Methods: Program implementation was evaluated using a mixed methods design that included information on program use, focus groups, and a parent survey. Constructs evaluated included frequency of literacy bag use, satisfaction with the program, and parent involvement with school. Participants were parents and teachers of preschool, kindergarten, and first grade students. In total, 22 participants joined four focus groups held in the fall and spring of the school year. Parents of 35 students completed surveys in the spring.
Results: In total, 960 literacy bags were checked out by families over the course of the school year. Synthesizing inductive and deductive themes, focus groups revealed LETS Read to be a satisfactory program with the potential to influence the home-school partnership. For example, one participant said, “[LETS Read] is great for teaching parents how to read with their kids.” Survey data revealed that 1/3 of parents identified their child as not having the necessary literacy skills to be successful in the subsequent grade. Nearly all parents (97%) reported teachers to be encouraging of literacy skills and the LETS Read program. Most parents (93%) reported their child’s teacher to be interested in knowing them and to be respectful of their parenting choices.

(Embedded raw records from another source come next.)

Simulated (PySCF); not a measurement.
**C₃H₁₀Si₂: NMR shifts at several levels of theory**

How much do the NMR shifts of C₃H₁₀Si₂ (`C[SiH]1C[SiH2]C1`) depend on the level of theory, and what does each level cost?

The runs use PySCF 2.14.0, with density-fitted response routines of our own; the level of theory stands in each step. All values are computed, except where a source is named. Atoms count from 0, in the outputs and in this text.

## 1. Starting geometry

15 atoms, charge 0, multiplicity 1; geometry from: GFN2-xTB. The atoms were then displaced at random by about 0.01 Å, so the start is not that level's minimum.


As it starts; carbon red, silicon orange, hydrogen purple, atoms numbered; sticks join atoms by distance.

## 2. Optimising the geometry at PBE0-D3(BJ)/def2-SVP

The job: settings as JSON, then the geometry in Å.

Conclusions: The LETS Read program was well-received by families and teachers. As a third of children were identified as potentially needing additional literacy skills to be successful in the upcoming grade, the program met an important need. The LETS Read program is one way that schools can provide caregivers with tools to pre-emptively support their children’s early literacy development, which may prevent later academic, social, and behavior difficulties.